By Bruce Robinson
The government has made three proposals — on planning, energy and waste — which constitute a typical mixture of green rhetoric without effective action and with new environmental threats, concessions to business, and further removal of democratic accountability to local communities.
The government proposes to hold “national debates” on large-scale planning issues such as nuclear power or airport expansion. Following this, detailed decisions on how and where these might be implemented are to be handed to an appointed commission. One aim is to reduce the time taken to come to decisions to an average of nine months with a “fast track” appeals system in place.
At the same time, the White Paper seeks to ease restrictions on industrial and commercial development and, most damning for its green claims, on out-of-town shopping centres, by removing the need to show a need for extra retail space.
This policy is based on proposals by Kate Barker, ex-economist at the bosses’ organisation, the CBI, who drew up original proposals for the government. Perhaps unsurprisingly, the CBI have welcomed the proposals as a way of cutting “red tape”.
The changes to planning tie in with the government statement on energy, which focused on the need to build a new generation of nuclear power stations. It looks as if the government has already made up its mind on the principle but has to go through a charade of public consultation, particularly after a judge ruled that the 2006 energy review consultation was “misleading”, “seriously flawed”, and “manifestly inadequate and unfair”.
There is to be a 20 week consultation process — starting now — with the DTI having already identified potential sites for new power stations where old coal and gas-fired stations will be decommissioned in Oxfordshire and the south-east including near Brighton.
Despite a verbal commitment to renewable energy, the 2006 consultation presented the choice as one between nuclear power and imported gas, supply of which, we are now repeatedly told, is not secure and subject to geo-political threats. So the nuclear option is now being presented as an immediate necessity if we want to stop the lights going out in 2015.

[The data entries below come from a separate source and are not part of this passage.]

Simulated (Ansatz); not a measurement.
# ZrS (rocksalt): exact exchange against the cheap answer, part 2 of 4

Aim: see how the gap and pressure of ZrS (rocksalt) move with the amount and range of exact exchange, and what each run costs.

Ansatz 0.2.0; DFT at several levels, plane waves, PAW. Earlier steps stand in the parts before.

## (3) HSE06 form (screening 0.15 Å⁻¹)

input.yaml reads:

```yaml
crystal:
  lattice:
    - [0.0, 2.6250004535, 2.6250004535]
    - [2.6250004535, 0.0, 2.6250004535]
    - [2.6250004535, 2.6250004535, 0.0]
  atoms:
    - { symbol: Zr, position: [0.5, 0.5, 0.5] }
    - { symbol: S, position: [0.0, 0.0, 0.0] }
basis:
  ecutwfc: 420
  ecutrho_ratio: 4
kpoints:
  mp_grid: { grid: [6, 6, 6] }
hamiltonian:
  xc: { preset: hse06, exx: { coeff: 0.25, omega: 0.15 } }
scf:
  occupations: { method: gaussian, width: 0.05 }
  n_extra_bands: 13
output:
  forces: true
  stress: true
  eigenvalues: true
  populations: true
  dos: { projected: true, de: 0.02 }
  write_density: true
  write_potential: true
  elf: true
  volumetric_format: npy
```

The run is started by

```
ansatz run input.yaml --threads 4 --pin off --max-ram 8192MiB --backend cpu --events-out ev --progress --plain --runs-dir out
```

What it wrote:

The third “green” announcement last week was on waste. Under an EU law local authorities face fines of £150 a tonne if they commit more waste to landfill than previously set targets. Britain uses a higher proportion of landfill than any other country in Europe. Miliband’s plans to reduce this include rewards or fines for consumers based on how much waste they produce or recycle.
There is little however to deal with the nub of the problem — the production of unnecessary packaging and the use of environmentally damaging materials by industry in the first place. There is to be an attempt to convince industry to cut junk mail and not to provide free plastic carrier bags. Both are however dependent on voluntary agreement. While some encouragement for consumers to recycle may be justified, it contrasts with the failure to talk about a strict legal regulation of business. Of course, New Labour understands nothing about the inability of a profit-based economy to take decisions that take account of the environmental consequences of the process of capital accumulation.
Each of these statements contains gestures towards dealing with climate change and other environmental problems. However because of New Labour’s unwillingness to offend its big business friends, its overall environmental policy is incoherent and will end up causing new damage.